Meantime, the Royal Navy will have been alerted to the attack and its response will be more or less automatic. I know this. There is no question of some conscience-struck captain of the HMS Stick-It-Up-Your-Jumper-Mate failing to carry out orders. How do I know this? My father was the carpenter who built the captains’ cabins of two nuclear submarines constructed at Camel-Lairds shipyard in Birkenhead in the 1960s: the Polaris sub “Renown” and the hunter-killer “Conqueror”. When prime minister Margaret Thatcher, in a fit of jingoistic rage, ordered Conqueror to sink the Argentinian cruiser “Belgrano” in 1982, the captain didn’t hesitate much. He carried his orders in good faith. My father was sick to his stomach, saying, “That was not what we built those subs for!” He had taken on the job with a bellyful of trepidations; and as he worked away panelling the bulkheads in teak and mahogany, he was doubleplus careful never to leave any irritating fault, no screwhead swarf or unbevelled edge, nor any untoward crossgrains that would disturb the occupant of that tiny, undersea living space. So, when Conqueror sent the young, conscript crew of the Belgrano to the bottom of the South Atlantic, Harold Lee cursed Mrs Thatcher. Having been away to sea himself - his ship the RMS Baltic came to the rescue of the schooner “Northern Lights” in 1929 – he had seen for himself what drowning in such circumstances meant. And then it came as no surprise to him when Argentina responded in kind, sinking six British ships, including “The Atlantic Conveyor” – which was a merchantman with a civilian crew. As a result of Thatcher’s anger, ten times the casualties were suffered in the recovery of those godforsaken islands.

I was a fulltime anti-nuclear campaigner at the time of the Falklands War, and my father and I had discussions about the rights and wrongs of deterrence. On the whole, he agreed with my opposition to the deployment of tactical nuclear weapons, such as the Cruise Missiles at Greenham Common and the Pershing IIs. But, even after the South Atlantic War was long over, he would support the upgrading of Britain’s deterrent to Trident. I still think the UK should have taken a different pathway back then, but realpolitik, ie the reality of world we live in, dictates how these things are played out. Bloodymire should never doubt that the Royal Navy will do its D U T Y.

Oh, you might ask, isn’t there some kind of dual key, here? Won’t Downing Street be on the blower to Donald J Duck, squatting deep in their brickbuilt shitehouse, for a quick consultation? Even if there was time (which there won’t be) between the launch of Russian missiles and the UK’s response, there is nothing a lame US president could do to restrain its number one ally’s response. Nor is there anything the Pentagon could do. Even Musk - with his vast array of satellites – could only warn the Russians of what they were already well aware: that their automated RSVP was safely due to arrive within minutes.

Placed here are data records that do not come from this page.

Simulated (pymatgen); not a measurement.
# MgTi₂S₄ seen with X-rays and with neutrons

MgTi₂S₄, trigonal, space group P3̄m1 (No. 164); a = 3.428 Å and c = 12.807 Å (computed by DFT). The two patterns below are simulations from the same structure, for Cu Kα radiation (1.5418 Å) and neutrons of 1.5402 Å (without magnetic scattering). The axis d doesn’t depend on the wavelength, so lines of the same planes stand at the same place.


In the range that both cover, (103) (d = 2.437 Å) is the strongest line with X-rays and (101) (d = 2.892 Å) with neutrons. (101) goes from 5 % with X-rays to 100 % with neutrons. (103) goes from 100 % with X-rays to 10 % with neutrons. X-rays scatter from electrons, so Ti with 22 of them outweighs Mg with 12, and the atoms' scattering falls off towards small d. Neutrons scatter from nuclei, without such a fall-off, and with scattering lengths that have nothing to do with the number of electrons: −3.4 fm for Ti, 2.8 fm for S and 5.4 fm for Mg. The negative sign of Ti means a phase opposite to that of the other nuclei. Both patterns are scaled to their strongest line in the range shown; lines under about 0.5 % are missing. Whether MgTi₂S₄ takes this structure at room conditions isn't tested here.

One of the four HMS Vanguard submarines is permanently at sea, and if tensions (as they probably would be) were at a heightened state, probably a second would have been scrambled. One sub, though, is all it takes. And whereas the Russians’ equipment is ageing, and has not been upgraded with the latest technology, Britain’s American supplied missiles are the last word. A Vanguard submarine can launch sixteen rockets that lift their nuclear payload into a low orbit, before each of which re-enters the atmosphere as eight retargetable warheads. You may do the maths on that yourself. But the weapons themselves are not American, they are British designed at AWRE Aldermaston and assembled at nearby ROF Burghfield (both places I have peace-camped at). Let’s say that as with the output of Russia’s rusting, land-based silos (post-Soviet Russia has not been able to maintain a seaworthy fleet of nuclear submarines) - 25% of these miss their targets, and a further 25% are somehow ack-acked. That leaves 100-plus warheads raining down to airburst in clusters of five or ten above Moscow, St Petersburg, Volgograd, Billy-Omsk and Bally-Tomsk (the Ural mountains will not get in their way). Bang, bang, bang.

The UK is a relatively small target, with its cities closely packed on the main island, so the kill-rate will be unspeakable. Russia, however, spans seven time-zones, taking up around a third of the Northern Hemisphere’s circumference. Its Western provinces are where most of the population, industry and infrastructure lie. So, unlike when targeting the UK, there will be vast areas unaffected by the blasts. Possibly, then, only about a fifth of the population will die at first, with another fifth following in the aftermath of the attack. To counter Mr Putin’s threat to destroy a civilisation, however, the upshot of Britain’s response won’t be so very different. The Kremlin will be gone, as will the Winter Palace, the Ballet Rus and the Nevsky Prospekt. The Moscow tocsin will melt into the ground it stands on. Infrastructure - from Arkangel to the Black Sea - will collapse. Most electronic equipment will fail because of the effects of Electro-Magnetic Pulse. No doubt, Putin and his henchmen will be safely ensconced underground. Maybe even a land line or two will remain and, if he chooses, the Russian leader will still be able to call a similarly hold-down Starmer on the phone and take things from there.

Tolstoy and Shakespeare will survive intact - as far as their works are concerned. As will recordings of Benjamin Brittain and Dimitri Shostakovich, copies of images made by Marc Chagall and David Hockney, and the steps of Swan Lake retraced by such UK dancers who take its fancy (and are still on their two feet).

Some people say things like ants or cockroaches will inherit the Earth. I’ve never bought that bogey-man’s tale. Humanity’s self-destructive tendencies, no matter how awesome, are just not effectively targeted at enough of its roots. In fact, I don’t see how such a Final Solution could be managed, without outside (ie Alien) intervention.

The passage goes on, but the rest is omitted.